Monday, November 14, 2005



Organizers of the ABA conference I attended last week crowed with pride when they announced, shortly before the meeting date, that they had scored Senator Orrin Hatch as keynote speaker for the event.

I’d never seen Hatch in person before, and my impression of the Senator was formed by a series of TV appearances when he was not at his best: it was during the Clarence Thomas confirmation hearings during and after the Anita Hill revelations. Hatch was like a deer in the headlights – stunned, dazed and completely at a loss for the right words to say.

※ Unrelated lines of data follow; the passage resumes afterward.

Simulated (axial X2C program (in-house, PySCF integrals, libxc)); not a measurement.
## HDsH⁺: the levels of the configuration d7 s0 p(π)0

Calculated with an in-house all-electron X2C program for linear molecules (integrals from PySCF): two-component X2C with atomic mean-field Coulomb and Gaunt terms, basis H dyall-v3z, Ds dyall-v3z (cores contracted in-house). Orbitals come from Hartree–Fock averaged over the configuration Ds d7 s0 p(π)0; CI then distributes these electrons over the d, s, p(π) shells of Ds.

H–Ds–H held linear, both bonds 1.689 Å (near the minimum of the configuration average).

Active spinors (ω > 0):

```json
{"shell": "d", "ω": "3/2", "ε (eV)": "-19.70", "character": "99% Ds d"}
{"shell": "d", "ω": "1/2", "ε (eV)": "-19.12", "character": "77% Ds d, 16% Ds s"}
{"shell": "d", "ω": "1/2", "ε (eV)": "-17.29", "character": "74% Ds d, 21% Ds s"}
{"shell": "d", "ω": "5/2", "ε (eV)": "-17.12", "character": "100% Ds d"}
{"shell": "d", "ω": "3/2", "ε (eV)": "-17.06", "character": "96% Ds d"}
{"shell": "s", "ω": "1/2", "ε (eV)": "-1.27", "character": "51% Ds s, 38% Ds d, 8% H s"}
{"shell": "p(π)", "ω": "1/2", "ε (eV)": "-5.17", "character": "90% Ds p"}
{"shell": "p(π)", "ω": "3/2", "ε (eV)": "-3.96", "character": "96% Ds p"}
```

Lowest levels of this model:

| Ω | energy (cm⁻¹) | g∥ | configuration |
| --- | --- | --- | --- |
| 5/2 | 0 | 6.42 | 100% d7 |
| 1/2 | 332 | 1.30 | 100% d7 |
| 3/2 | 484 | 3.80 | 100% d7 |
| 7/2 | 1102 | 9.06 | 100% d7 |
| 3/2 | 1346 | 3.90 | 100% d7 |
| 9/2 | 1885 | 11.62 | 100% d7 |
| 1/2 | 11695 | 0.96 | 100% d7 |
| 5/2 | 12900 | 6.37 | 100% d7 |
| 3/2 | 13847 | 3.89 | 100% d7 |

But I guess you don’t get elected five successive terms to the U.S. Senate without being able to work a room, and Hatch – with a law degree and 14 years of law practice behind him – spoke to the room full of lawyers with clarity and intelligence on various legal issues.

He cogently explained the Class Action Fairness Act; offered a surprising and insightful critique of BMW v. Gore, the wrong-headed Supreme Court decision that imposed constitutional due process limits on punitive damage awards, as an example of “judicial activism”; and came across as moderate (albeit Republican and conservative) on tort reform, referring frequently to the fact that he had worked on the plaintiff side (i.e., as a “trial lawyer”) for a few years of his law practice.

And yet, “statesmanlike” is not the word that captures my overall impression of the 71-year-old, five-term Senator. His strategy at charming us was to aim at plain-spoken folksiness, but he missed that target more often then he hit it, ultimately coming across as inappropriate and even a bit vulgar.

He referred to President George H.W. Bush as “Bush-one,” as when explaining that his (Hatch’s) son, “who was in the office of White House counsel under Bush-one, is now a plaintiff’s lawyer in Utah.”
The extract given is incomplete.